Defying death and preserving dignity | Page 3 | Sunday Observer

Defying death and preserving dignity

20 May, 2018
Ernest Hemingway working on a book in December 1939 (Pic: Wikipedia)
Ernest Hemingway working on a book in December 1939 (Pic: Wikipedia)

Literary critics consider Ernest Hemingway as a master stylist and probably the most influential prose writer in the 20th century. He had a reputation for blood sports such as, bullfighting and hunting. His novel “For Whom the Bell tolls” (1940) depicted his sympathy towards the Loyalist side in the Spanish Civil War. He won the Nobel Prize for Literature for his brilliant novel “The Old Man and the Sea”.

Like Coleridge’s “The Ancient Mariner” or Joseph Conrad’s “Heart of Darkness,” “The Old Man and the Sea” can be read on more than one level of meaning. It is both, an exciting and adventurous tale. The story is based on one of his adventures during a fishing expedition in Cuba. The protagonist Santiago reveals his character through his endless monologue with nature, including the fish. The novel is a silent testimony to his incredible gift of relating to nature and describing it.

Even those who are not doing literature for an examination should read “The Old Man and the Sea” because it is not only a moral fable but also a parable of artistic creation. Hemingway said, “I tried to make a real old man, a real boy and a real fish and real sharks. But if I made them good and true enough they would mean many things. The hardest thing is to make something really true and something truer than true.” True to his words he wrote a marvellous novel.

Sense of community

According to A.M.G. Sirimanne, an eminent literary critic, the old man awakens to a sense of community and the need for love and companionship at the end of the novel. He is a primitive archetype, the human essence winnowed and sifted by age and experience, an elemental essence in the way King Lear at the end of the play becomes an element within human limitations.

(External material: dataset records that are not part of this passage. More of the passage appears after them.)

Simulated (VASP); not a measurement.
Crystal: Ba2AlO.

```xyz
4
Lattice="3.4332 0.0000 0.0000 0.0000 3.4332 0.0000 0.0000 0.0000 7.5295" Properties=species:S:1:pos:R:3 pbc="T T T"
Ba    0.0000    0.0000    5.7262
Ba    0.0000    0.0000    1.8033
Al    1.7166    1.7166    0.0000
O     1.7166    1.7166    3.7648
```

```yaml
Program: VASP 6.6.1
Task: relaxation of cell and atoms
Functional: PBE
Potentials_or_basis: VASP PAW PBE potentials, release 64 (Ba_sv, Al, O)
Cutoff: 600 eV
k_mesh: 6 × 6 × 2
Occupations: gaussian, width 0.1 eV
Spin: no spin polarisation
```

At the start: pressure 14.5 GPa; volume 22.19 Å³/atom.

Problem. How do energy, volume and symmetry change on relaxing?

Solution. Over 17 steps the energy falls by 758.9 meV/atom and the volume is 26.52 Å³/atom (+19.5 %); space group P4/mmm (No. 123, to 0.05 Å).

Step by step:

Hemingway and Scott Fitzgerald had a friendship that blew hot and cold over two decades. One day, Fitzgerald remarked, “Ernest would always give a helping hand to a man on a ledge a little higher up.” Arthur Higbee, a correspondent for the United Press met Hemingway in the Ritz bar in 1956. Higbee was sitting with a girl to bid her farewell. The girl while looking around spotted Hemingway talking to someone at the end of the bar.

“Isn’t that Hemingway?” she asked.

“It’s Hemingway all right,” he said.

Bloody Marys

She then asked Higbee to invite Hemingway for a drink. Higbee cautiously approached Hemingway and told him that a young lady wished to have a drink with him. After answering another phone call Hemingway came and sat down. Higbee ordered a round of Bloody Marys.

After exchanging pleasantries, Hemingway said he had to leave. When Higbee signalled the waiter for the bill, he said Hemingway had already paid it. Hemingway always obliged when strangers walked up to him and asked him for his autograph or to have a drink. He never put on airs although he was a Nobel Prize winning author.

Hemingway (1898-1961) was born in Oak Park, Illinois, but spent most of his boyhood in Michigan, where his father was a doctor. He encouraged his son to enjoy camping in order to teach him the rudiments of physical courage and endurance. Hemingway worked as a reporter for his school newspaper. He graduated from high school but did not go to college. After working as a reporter on the “Kansas City Star,” he volunteered to serve in the American ambulance unit in France during World War I. He was severely wounded in the war.

Writing fiction

After the war he wished to settle down in the United States but opted to live in Paris like many other American writers. Again, he became a newspaper reporter and supported his small family. It was at that time that he started writing fiction.

He said, “I found the greatest difficulty, aside from knowing what you really felt, rather than what you were supposed to feel or had been taught to feel, was to put down what really happened in action: What the actual things were which produced the emotion that you experienced.”

While living in the United States Hemingway admired Sherwood Anderson’s stories, but when he moved to Paris he came under the influence of Gertrude Stein. However, he did not want to follow Stein’s style of writing. Instead, he developed his own prose style. After publishing “Our Time” (1925), a collection of stories, “The Sun Also Rises” (1926) and “A Farewell to Arms” (1929), Hemingway established himself as a writer.

Hemingway was on par with two of his contemporaries such as, Fitzgerald and William Faulkner as far as his stories are concerned. His short story writing skills attracted many followers. Once he compared his method to the principle of the iceberg.

“There is seven-eighths of it under water for every part that shows. Anything you know you can eliminate and it only strengthens your iceberg. It is the part that doesn’t show. If a writer omits something because he does not know it, then there is a hole in the story.”

Complex meanings

If you happen to read his short story, “The Snows of Kilimanjaro”, you will come across complex meanings beneath the surface of apparently simple actions and dialogue. His philosophy in writing fiction appears to be defying death and preserving your dignity. As a successful writer he earned a great deal of money. When “The Snows of Kilimanjaro” was made into a film, it became a box office success.

Hemingway rarely analyzed his method of writing fiction. However, he has justified the way he was writing. In a preface to one of his collections of stories he wrote, “In going where you have to go, and doing what you have to do, and seeing what you have to see, you dull and blunt the instrument you write with.

But I would rather have it blunt and dull and know I had to put it on the grindstone again and again and hammer it into shape and put a whetstone to it, and know that I had something to write about, than to have it bright and shining and nothing to say, or smooth and well-oiled in the closet, but unused.”

With all his literary achievements the tragic end came when Hemingway shot himself with a shotgun in his Idaho hunting lodge.